Chennai-based Shriram group’s proposed merger of its financial services business with IDFC Bank to create a financial conglomerate is a display of animal spirits in a financial sector that has been listless at best, of late. The merger will be of significant long-term gain to IDFC and to Shriram shareholders but only if three hurdles are cleared in the short term: obtain regulatory clearances, absorb Shriram’s not-insignificant non-performing assets, and bridge the cultural chasm between suited-booted, high-paid IDFC employees and the frugal, man-in-the street culture of the Shriram group. The pact, to be finalised within 90 days, will double IDFC’s loan book to Rs 1.5 lakh crore by 2020, expand the bank’s retail footprint, and give IDFC a presence in multiple financial businesses, ranging from insurance to share-broking.
The management has projected about 10 million customers of Shriram Capital as the potential client base for IDFC Bank. Rightly, an increased asset base would also make it necessary for the merged entity to grow deposits at a fast clip to enjoy lower cost of funds to support the loan book growth. This wide support base will help IDFC face up to a not-improbable challenge to mainline banking from a new breed of fintech companies that are beginning to show their long-term threat to banking as we know it today. The deal remains subject to approvals by the boards, shareholders, regulators and third parties. If it fructifies, an NBFC, that financed trucks for people who had no access to formal finance, will disappear. This could play out in two ways. A large arm of formal finance could make a broad entry into the world of the previously unbanked.

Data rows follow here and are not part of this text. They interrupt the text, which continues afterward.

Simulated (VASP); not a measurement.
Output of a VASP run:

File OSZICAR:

Or, the unbanked could lose a form of financing it used to have access to. It is devoutly to be wished for that the result would be to extend the reach of formal finance.
Apart from valuing Shriram group companies at levels that would make sense for their shareholders to approve the merger, IDFC would have to persuade the RBI to allow a common holding company to own both a bank and an NBFC, Shriram Transport Finance.